Shah Abdul Majid Qureshi was born in a village in Sylhet, the eldest of three brothers and a sister. His father was forced to sell his land after spending much of his income on educating his sons, and the family lived in impoverished circumstances. To escape a life of hardship and help his family, Qureshi decided to follow the example of many of his fellow Sylhetis and try to get work on a ship with a view to migrating to America or Britain. With this in mind, he left for Calcutta in 1934. After various failed attempts, he finally managed to escape from a ship docked at Tilbury, making his way to east London where he found lodgings with other recently arrived Sylhetis.

Qureshi began his working life in Britain selling chocolates in pubs. He soon moved on to working in various Indian restaurants (including the Bengal Restaurant in Percy Street) and, in 1938, opened his first restaurant, Dilkush Delight, in Windmill Street, Soho. By 1944, he owned a different restaurant off Charlotte Street. This became known as the 'India Centre' because numerous politically active South Asians congregated there for meetings. During this period, Qureshi himself became involved in political and welfare activities concerning the South Asian community in London. He was an active member of the Hindustani Social Club and co-founder (with Ayub Ali) and President of the Indian Seamen's Welfare League. He also attended some India League meetings. A Muslim, Qureshi worshipped at the East London Mosque and helped form the London Muslim League with Abbas Ali.

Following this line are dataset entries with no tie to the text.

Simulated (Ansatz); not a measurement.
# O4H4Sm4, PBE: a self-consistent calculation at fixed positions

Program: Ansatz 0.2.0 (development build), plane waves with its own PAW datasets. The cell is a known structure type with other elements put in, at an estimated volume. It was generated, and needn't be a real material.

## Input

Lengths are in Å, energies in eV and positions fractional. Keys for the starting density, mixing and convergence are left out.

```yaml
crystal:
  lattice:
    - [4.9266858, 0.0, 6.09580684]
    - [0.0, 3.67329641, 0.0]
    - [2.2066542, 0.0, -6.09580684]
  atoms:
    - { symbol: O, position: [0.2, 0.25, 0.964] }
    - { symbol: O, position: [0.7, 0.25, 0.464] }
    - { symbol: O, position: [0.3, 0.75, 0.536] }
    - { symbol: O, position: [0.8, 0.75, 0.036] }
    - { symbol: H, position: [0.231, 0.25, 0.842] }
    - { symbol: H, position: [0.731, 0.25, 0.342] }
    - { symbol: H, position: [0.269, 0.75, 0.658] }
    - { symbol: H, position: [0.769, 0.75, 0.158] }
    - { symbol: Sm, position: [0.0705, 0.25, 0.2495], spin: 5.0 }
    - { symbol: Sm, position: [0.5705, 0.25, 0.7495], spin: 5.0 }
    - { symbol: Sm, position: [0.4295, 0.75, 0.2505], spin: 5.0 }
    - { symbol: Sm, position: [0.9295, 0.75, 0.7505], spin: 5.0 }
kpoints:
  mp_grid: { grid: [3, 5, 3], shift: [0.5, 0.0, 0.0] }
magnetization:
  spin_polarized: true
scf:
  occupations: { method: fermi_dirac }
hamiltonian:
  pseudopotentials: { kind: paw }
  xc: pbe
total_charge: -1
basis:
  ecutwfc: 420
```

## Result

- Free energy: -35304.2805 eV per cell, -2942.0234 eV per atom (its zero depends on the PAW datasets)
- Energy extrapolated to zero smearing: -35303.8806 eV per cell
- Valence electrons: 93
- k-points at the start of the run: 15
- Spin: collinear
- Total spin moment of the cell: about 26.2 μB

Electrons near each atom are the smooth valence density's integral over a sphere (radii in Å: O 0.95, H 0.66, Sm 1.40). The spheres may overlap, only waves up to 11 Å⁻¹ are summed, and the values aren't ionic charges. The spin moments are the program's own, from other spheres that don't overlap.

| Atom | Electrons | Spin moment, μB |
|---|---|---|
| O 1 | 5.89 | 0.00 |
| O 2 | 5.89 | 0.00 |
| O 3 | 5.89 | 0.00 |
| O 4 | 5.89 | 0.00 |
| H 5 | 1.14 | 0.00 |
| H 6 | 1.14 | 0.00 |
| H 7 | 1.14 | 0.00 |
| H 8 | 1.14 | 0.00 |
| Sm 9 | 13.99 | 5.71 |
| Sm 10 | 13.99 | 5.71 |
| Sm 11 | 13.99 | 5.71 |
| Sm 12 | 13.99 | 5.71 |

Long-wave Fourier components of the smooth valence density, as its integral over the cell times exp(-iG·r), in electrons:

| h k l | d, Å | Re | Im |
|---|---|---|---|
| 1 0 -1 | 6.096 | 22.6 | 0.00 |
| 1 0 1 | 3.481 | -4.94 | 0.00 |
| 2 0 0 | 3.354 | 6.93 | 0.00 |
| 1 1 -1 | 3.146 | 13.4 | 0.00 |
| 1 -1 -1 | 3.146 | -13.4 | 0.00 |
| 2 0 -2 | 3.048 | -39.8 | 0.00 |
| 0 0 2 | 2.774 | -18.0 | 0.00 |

Qureshi married on his first return trip to Sylhet in 1946 and eventually, in the 1970s, brought his wife and children to England where the family remained.

Example: 

Adams, Caroline, Across Seven Seas and Thirteen Rivers (London: THAP, 1987), pp. 140–77

Date of birth: 
25 Sep 1915
Content: 

This is a transcript of an oral narrative by Shah Abdul Majid Qureshi in which he recounts his reasons for migration to Britain and the conditions and events of his life after migration.

Connections: 

Abbas Ali, Ayub Ali, Mushraf Ali, Taslim Ali (early pioneer of facilities for Muslims in Britain), Surat Alley, Syed Tofussil Ally, Mulk Raj Anand (both attended inaugural meeting of East End branch of India League), B. B. Ray Chaudhuri (on the executive committee of the Indian Seamen's Welfare League), Abdul Hamid (barrister and involved with Indian Seamen's Welfare League), Kundan Lal Jalie, Krishna Menon, Narayana Menon (both attended inaugural meeting of East End branch of India League), Mr Nandev (helped him out with restaurant), Mr Rahim and Mr Yassim (original owners of Shafi’s Restaurant), Said Amir Shah (both attended inaugural meeting of East End branch of India League), Maharaja of Siraikullah (served him and his party at restaurant), Dr C. B. Vakil (on the executive committee of the Indian Seamen's Welfare League).

Extract: 

In 1938, I saved enough to open my own restaurant - in Windmill Street. I can claim that I was the first Sylhetti man to own a restaurant...At that time most of the customers were Indians...We used to get English customers too - those English people who had been in the Indian Civil Service and all that...Then the student community from Bengal, they started coming, because they knew that they wouldn't have any worry for shelter, and they could find work as waiters, and at the same time they used to take admission in the Law Institutes, or in any institution. Students from all Bengal - East and West, Hindu and Muslim. So all the credit goes to that fellow who started the restaurants.

Secondary works: 

Adams, Caroline, Across Seven Seas and Thirteen Rivers (London: THAP, 1987)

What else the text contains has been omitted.